Electrical steel (e-steel) is a soft magnetic material that plays a key role in various technological applications such as generators, motors and transformers. Non-grain oriented e-steel is widely used in the fabrication of the motor for eDrives: in the stator (demanding optimized magnetic properties) and in the rotor (requiring optimized mechanical properties). Mechanical stress induced during material processing, motor construction and operation conditions has a large impact on the magnetic characteristics of e-steel and can have a negative impact on the flux density distribution and the core loss (i.e. performance) at a machine level. A post-annealing process can help to recover partially the initial material characteristics by releasing stress. However, limitation in the maximum temperature applies since the insulation coating usually does not stand temperatures above 820 °C without irreversible damage.
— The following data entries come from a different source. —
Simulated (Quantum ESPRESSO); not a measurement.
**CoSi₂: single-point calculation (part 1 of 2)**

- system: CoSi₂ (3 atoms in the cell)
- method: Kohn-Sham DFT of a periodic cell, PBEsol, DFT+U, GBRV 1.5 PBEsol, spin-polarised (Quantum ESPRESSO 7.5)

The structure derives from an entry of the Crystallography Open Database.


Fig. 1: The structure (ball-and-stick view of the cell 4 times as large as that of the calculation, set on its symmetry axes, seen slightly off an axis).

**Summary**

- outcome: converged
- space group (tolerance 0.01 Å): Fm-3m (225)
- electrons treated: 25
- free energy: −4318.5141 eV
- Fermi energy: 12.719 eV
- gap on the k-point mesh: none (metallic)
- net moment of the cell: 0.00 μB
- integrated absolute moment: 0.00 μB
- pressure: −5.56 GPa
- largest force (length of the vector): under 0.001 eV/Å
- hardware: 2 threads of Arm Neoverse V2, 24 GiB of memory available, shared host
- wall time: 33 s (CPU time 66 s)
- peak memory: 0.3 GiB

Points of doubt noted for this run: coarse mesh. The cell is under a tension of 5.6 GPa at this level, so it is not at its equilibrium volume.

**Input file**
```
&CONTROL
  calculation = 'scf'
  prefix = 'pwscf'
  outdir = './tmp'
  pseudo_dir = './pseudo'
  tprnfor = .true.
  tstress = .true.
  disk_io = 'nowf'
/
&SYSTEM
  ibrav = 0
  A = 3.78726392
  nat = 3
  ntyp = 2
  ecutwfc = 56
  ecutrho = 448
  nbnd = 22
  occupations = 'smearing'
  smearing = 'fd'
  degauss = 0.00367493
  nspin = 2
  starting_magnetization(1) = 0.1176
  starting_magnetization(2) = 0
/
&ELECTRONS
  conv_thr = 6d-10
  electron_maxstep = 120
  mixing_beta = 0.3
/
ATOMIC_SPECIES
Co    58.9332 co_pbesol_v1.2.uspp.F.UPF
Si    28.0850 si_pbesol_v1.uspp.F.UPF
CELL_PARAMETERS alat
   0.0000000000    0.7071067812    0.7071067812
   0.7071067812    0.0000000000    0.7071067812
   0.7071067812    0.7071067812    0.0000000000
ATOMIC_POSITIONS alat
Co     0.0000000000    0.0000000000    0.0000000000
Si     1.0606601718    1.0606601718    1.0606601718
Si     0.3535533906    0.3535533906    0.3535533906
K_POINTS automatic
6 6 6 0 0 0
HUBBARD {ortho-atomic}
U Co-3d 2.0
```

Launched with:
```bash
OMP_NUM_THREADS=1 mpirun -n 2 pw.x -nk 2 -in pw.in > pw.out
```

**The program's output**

Studying locally the evolution of the magnetic domain configuration is used to understand the influence of external mechanical stress in e-steel. In this work, we aim to establish a correlation between the stress induced on e-steel strip samples with different thickness along two opposite directions (rolling direction and transverse-to-rolling direction) and the evolution of the magnetic domain configuration under different operation conditions. This will be done following two complementary paths (external and in-situ application of stress) by using a Magneto-Optical Kerr effect (MOKE) microscope and a single sheet tester (SST). The possibility to modify locally the composition, morphology and microstructure will be also studied in view of increasing locally the mechanical strength for rotor applications.